Moira Macdonald Seattle Times

Florence Cathcart (Rebecca Hall), a young woman in post-World War I London, is haunted, not by ghosts, in which she resolutely doesn’t believe, but by memories of people she’s lost.

Slender as a candle wick and pale as moonlight, she practices a profession at odds with her fragile appearance: Florence is a professional ghost debunker who uses scientific data to explain ghostly phenomenon with crisp certainty. In the early scenes of Nick Murphy’s period thriller “The Awakening,” she’s weary and ready to take a break from her work – but is then asked by a troubled schoolmaster (Dominic West) to come to a boys academy in the countryside, to investigate the ghostly appearance of a child.

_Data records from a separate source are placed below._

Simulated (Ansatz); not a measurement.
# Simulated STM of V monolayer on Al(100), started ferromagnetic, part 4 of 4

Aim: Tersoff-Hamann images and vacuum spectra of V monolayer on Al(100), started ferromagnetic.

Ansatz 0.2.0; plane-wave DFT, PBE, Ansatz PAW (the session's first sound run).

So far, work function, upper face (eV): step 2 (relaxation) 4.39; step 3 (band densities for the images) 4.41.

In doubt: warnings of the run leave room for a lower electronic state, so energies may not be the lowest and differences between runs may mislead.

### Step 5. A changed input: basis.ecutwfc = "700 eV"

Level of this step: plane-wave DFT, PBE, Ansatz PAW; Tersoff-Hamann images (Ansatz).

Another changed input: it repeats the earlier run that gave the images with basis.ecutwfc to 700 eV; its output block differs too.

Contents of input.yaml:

Things unfold from there in pleasantly creepy and beautifully art-directed fashion: large, creaky school where things go bump in the night (and day); strange faculty members hostile to Florence’s work; a kindly matron (Imelda Staunton) with secrets of her own. The film looks delicately faded, like an old photograph; the school, a sprawling stone structure in the middle of nowhere, looks like a place, in the matron’s words, where people understand loneliness.

Though the story spirals a little out of control in the film’s final scenes, “The Awakening” offers the low-key pleasures of an old-fashioned thriller and a lovely central performance. The talented Hall, who brings a breezy matter-of-factness to Florence in her early scenes, lets us see the character becoming blurred as she slowly loses her grip on certainty – moving from black and white to shades of gray, walking through a door that she’s afraid to open.